How sharp cusps on black hole horizons link two colliding holes to the single remnant
This paper studies a surprising geometric feature that appears when two black holes collide head-on. Using numerical simulations of two non-spinning black holes, the authors track the black hole boundaries and show how sharp points, or cusps, form on otherwise smooth horizons. They measure how the mass and higher mass multipole moments behave at these cusps and propose a simple, phenomenological model for the process.
Instead of relying only on the outgoing gravitational waves, the team follows quasi-local horizons—three-dimensional surfaces built from a sequence of two-dimensional “marginally outer trapped surfaces” (MOTSs). These quasi-local horizons (QLHs) can be evolved in time inside the simulation. The authors compute horizon measures such as mass and higher multipoles as functions of time up to and through the merger. They report a discontinuous jump in those quantities at the moment of merger, and they connect that jump to the formation of a cusp on the merging horizons.
At a high level, the idea is that horizons change when infalling radiation and nonlinear curvature fall onto them. QLHs record those fluxes directly, so their area and multipole moments change. In a head-on merger the two separate horizons approach each other and then connect through a cusp. That cusp is a singular geometric feature in the otherwise smooth horizon foliation and plays a central role in how the two initial black holes become one remnant.
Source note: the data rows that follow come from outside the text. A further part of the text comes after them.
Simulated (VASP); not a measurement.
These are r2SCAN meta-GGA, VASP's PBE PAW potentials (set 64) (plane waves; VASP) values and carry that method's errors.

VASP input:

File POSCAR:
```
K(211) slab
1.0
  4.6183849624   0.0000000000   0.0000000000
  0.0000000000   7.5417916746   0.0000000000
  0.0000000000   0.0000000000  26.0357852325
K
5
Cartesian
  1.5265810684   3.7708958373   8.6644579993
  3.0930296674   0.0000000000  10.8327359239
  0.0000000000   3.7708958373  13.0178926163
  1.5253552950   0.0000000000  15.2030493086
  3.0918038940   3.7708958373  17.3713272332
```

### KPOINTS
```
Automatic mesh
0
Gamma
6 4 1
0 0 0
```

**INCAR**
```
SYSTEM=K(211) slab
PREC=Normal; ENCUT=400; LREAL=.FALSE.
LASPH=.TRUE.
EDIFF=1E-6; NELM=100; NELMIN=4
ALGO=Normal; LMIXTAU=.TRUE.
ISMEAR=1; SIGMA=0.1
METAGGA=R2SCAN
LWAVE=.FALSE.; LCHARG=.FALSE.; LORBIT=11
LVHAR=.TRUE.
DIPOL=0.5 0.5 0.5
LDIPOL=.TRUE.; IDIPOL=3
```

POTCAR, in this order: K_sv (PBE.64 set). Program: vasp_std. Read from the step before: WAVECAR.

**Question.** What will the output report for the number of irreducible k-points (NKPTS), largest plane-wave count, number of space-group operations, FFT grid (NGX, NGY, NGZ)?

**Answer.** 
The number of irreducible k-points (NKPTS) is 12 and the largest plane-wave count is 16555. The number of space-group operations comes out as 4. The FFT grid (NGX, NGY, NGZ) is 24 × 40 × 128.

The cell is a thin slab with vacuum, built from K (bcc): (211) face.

This horizon-based view offers a complementary route to the more common waveform-based methods for predicting the remnant’s properties. If the link between horizon dynamics and the outgoing gravitational waves is robust, then tracking QLHs could help predict which quasi-normal modes (the characteristic “ringing” frequencies of the remnant) are excited and with what amplitudes. The paper cites growing numerical evidence that infalling fluxes at the horizon and the observed wave signal are closely related, so horizons may contain useful, local information about the merger.